Was it when his own president tried to push him out the door last year, and only the governor’s intervention saved his job for one more year?

Was it enduring his third straight losing season, a school record?

Was it last weekend, when only 2,000 people showed up to say goodbye in the stadium named in his honor?

Or will the hardest part come on Saturday, when the 78-year-old Robinson leads the Grambling State University Tigers one last time in the State Farm Bayou Classic against Southern?

None of the above. Those who know “Coach Rob” know the hardest part will be on Sunday. For the first time since 1941, Eddie Robinson will wake up as an ex-coach, his playbook replaced by a scrapbook.

“Eddie truly thinks there’s not going to be anything left for him,” said Collie Nicholson, one of Robinson’s closest friends.
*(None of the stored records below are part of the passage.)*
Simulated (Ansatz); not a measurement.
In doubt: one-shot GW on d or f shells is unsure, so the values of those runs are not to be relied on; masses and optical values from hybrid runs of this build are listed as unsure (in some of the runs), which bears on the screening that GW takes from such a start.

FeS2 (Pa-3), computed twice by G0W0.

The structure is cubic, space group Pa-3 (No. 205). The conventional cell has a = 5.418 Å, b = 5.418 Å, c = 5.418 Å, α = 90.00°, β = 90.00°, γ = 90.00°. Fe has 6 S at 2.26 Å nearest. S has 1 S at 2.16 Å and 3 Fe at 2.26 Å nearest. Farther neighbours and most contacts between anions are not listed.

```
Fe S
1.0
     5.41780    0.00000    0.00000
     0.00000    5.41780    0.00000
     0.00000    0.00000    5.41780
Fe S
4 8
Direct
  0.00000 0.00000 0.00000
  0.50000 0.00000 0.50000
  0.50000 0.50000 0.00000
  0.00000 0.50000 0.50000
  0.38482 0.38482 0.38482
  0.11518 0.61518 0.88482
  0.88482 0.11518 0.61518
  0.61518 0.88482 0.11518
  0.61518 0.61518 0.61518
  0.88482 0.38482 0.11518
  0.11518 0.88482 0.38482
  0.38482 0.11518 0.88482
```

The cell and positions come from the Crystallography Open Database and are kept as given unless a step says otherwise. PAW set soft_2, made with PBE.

As Nicholson spoke, he gestured to the other side of a room in a corner of the Louisiana Superdome, where a smiling Robinson, in a dapper brown suit accented by a patterned silk pocket square, was posing for snapshots with admirers. Robinson’s PR man had been trying to get the coach on his way for a good 20 minutes, but a knot of well-wishers had hemmed in Robinson like a quarterback in a collapsing pocket. The flashbulbs popped as Robinson hugged the women and children and grasped every hand that was thrust at him.

Nicholson and Robinson drove down to New Orleans that morning for a press conference hyping Saturday’s Bayou Classic matchup. It was needless hype. Tickets sold out a week ago.

“He’s still Eddie,” Nicholson said. “He’s going to be in demand every day, 365 days a year.”

Robinson joked with reporters about the kind of demands he’ll face as soon as he takes off his whistle.

“My wife is not going to put an apron on me,” Robinson said. “I’m not going to wash dishes and take them out of the dishwasher. And don’t tell me where everything is around the house, because I haven’t known for 55 years and there’s no reason for me to know now.”

Robinson laughed, but there it was. The man has 408 victories, more than any football coach in history, but he doesn’t want to go. And that’s the hardest part for the many who love Robinson and cherish his singular career.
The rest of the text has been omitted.